Simulate data with linear confounding and causal effect following a step-function

Simulation of data from a confounded non-linear model. Where the non-linear function is a random regression tree. The data generating process is given by: $$Y = f(X) + \delta^T H + \nu$$ $$X = \Gamma^T H + E$$ where $f(X)$ is a random regression tree with $m$ random splits of the data. Resulting in a random step-function with $m+1$ levels, i.e. leaf-levels. $$f(x_i) = \sum_{k = 1}^K 1_{\{x_i \in R_k\}} c_k$$ $E$, $\nu$ are random error terms and $H \in \mathbb{R}^{n \times q}$ is a matrix of random confounding covariates. $\Gamma \in \mathbb{R}^{q \times p}$ and $\delta \in \mathbb{R}^{q}$ are random coefficient vectors. For the simulation, all the above parameters are drawn from a standard normal distribution, except for $\delta$ which is drawn from a normal distribution with standard deviation 10. For a split a covariate is sampled uniformly and split at a random point using a beta distribution (with both shape parameters equal 2) on the support of the chosen covariate. The leaf levels $c_k$ are drawn from a uniform distribution between $cl$ and $cu$.

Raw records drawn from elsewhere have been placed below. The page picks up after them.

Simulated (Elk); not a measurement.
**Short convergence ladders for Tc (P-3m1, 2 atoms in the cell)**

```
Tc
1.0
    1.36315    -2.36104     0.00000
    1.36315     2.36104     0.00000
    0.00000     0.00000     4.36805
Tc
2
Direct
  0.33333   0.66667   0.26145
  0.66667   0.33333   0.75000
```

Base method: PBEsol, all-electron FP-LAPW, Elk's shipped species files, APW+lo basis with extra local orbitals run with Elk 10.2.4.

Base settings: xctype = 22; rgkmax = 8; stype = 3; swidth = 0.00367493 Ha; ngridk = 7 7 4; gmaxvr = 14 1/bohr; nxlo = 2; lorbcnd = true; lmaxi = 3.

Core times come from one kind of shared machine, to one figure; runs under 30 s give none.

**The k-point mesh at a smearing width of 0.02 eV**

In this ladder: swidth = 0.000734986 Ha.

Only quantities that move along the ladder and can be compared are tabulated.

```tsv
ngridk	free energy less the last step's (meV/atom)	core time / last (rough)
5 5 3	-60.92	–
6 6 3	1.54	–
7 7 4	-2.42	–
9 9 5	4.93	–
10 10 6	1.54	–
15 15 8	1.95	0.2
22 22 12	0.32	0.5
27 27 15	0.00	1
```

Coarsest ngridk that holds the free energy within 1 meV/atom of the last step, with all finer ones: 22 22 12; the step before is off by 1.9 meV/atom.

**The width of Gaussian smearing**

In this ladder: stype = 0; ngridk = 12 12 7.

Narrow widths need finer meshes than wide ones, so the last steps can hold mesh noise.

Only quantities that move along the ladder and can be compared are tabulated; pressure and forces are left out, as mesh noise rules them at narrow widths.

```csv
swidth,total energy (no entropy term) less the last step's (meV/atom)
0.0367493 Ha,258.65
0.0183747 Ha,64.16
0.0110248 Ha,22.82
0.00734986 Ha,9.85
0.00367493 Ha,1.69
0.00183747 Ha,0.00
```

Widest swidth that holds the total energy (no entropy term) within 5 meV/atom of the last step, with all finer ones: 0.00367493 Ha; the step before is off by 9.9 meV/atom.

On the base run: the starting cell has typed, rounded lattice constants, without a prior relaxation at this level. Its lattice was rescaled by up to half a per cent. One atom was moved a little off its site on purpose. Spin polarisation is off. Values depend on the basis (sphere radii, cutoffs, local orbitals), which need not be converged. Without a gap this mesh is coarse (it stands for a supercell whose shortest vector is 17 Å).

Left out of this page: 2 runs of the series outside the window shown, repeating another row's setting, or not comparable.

simulate_data_step(q, p, n, m, make_tree = FALSE, cl = -50, cu = 50)

Arguments

q: number of confounding covariates in H
p: number of covariates in X
n: number of observations
m: number of splits done using a random covariate
make_tree: Whether the random regression tree should be returned.
cl: lower limit of the uniform distribution of the step levels
cu: upper limit of the uniform distribution of the step levels

Value

a list containing the simulated data:

X: a matrix of covariates
Y: a vector of responses
f_X: a vector of the true function f(X)
j: the indices of the causal covariates in X
tree: If make_tree, the random regression tree of class SDTree

References

There are no references for Rd macro \insertAllCites on this help page.

Author

Markus Ulmer

Examples

set.seed(42)
# simulation of confounded data
sim_data <- simulate_data_step(q = 2, p = 15, n = 100, m = 2, make_tree = TRUE)
X <- sim_data$X
Y <- sim_data$Y

all(predict(sim_data$tree, data.frame(X)) == sim_data$f_X)
#> [1] TRUE
plot(regPath(sim_data$tree))